I asked a few of my Jewish sports acquaintances for their takes on the Ryan Braun situation. Here are their responses.
* Howard Megdal, author of The Baseball Talmud and the forthcoming Wilpon’s Folly: “If it turns out that Ryan Braun did take an illegal substance, it’s unquestionably bad for the Jews. Not Bernie Madoff bad, but slightly worse than ‘They canceled The Goldbergs‘ bad.”
* Lawyer and blogger Andrew Wolfenson thinks “Braun’s Positive Drug Tests a Negative for Jews and Baseball.”
* MLB writer Jonathan Mayo — who has actually covered Braun as the ballplayer progressed through the minor leagues — contributes a column to his hometown Pittsburgh Jewish Chronicle. His latest comes the closest to my own opinion on the situation.

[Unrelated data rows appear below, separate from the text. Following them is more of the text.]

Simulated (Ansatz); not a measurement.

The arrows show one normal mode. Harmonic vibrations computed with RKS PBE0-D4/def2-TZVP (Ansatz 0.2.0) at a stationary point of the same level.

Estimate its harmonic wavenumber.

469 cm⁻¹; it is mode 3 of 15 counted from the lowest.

* Tablet’s Marc Tracy: “With the caveat that he denies the accusation and we can’t seem to know for sure yet whether he is guilty of taking PEDs, I think this shows the peril of investing much of one’s sense of self-worth in the character of a total stranger, which is what the Jewish identification with Jewish athletes essentially is.”
I asked, “Can we agree that he took something that made for a positive result, even if it was never intended as a PED (which is my theory)?” To which he replied, “Seems that way! If I were laying odds I’d say it’s a Manny [Ramirez]-type situation, where one of the masking agents showed up.”
* Martin Abramowitz, the creator behind the Jewish Major Leaguer card set, wrote the issue of Braun’s religion would be
Fair if these outlets also previously described him as a Jewish MVP.
By the way, I’m reminded of the story told of Theodore Herzl’s response when a fellow Zionist came to him with the shocking and tragic news that, in the Land of Israel, athe authorities had actually apprehended the first Jewish thief. Herzl’s response: something like: “How wonderful; at last we’re a normal nation, with our own thieves.”
By the way, I’m not implying that Braun is guilty as charged. I wouldn’t at all be surprised to learn of his innocence. Meanwhile, a la the Joe Jackson episode, “Tell us we shouldn’t be cryin’, Ryan.”
* Rabbi Jason Miller, who frequently blogs about the confluence of Judaism and sports, wrote
As a Conservative Jew I follow matrilineal descent in a Halachic (Jewish legal) framework which means that because Ryan Braun’s father is Jewish but not his mother, I would not consider him Jewish for such things as the officiation of a wedding or to be honored with an aliyah in synagogue. However, since he considers himself to be Jewish, I regard him as a Jewish baseball player (several current major leaguers fall into this camp). Thus, if I regard Braun as a Jewish player when he wins the NL Rookie of the Year award (2007) or the NL MVP award (2011), I have to regard him as a Jewish player when he fails a performance enhancing drug test.
I remain hopeful that the test was faulty and that Braun will get his good name back. It is a sad and unfortunate turn of events for this very talented player. Jewish children are in need of good role models and no matter if Braun doesn’t count in many people’s Halachic definition of a Jewish person, he has served as a good role model during his Major League Baseball career as he has been in the public spotlight. Certainly this will change if the results of the drug test are validated. Cheating is a clear violation of Jewish values and I’m praying that Braun will be vindicated.
* And veteran Star-Ledger columnist and author Jerry Izenberg said, “Don’t have a clue what he did or did not take and neither does any other writer or broadcaster. If he did it, he deserves whatever he gets (I have never voted for Mark McGwire for the Hall of Fame and did not this year; same for all of them including Roger C[lemens]). But I have seen test error or reasonable explanations before so I think it wise to withhold any judgment until we really know, But circumsized or uncircumsized, [Braun] is a hell of a baseball player.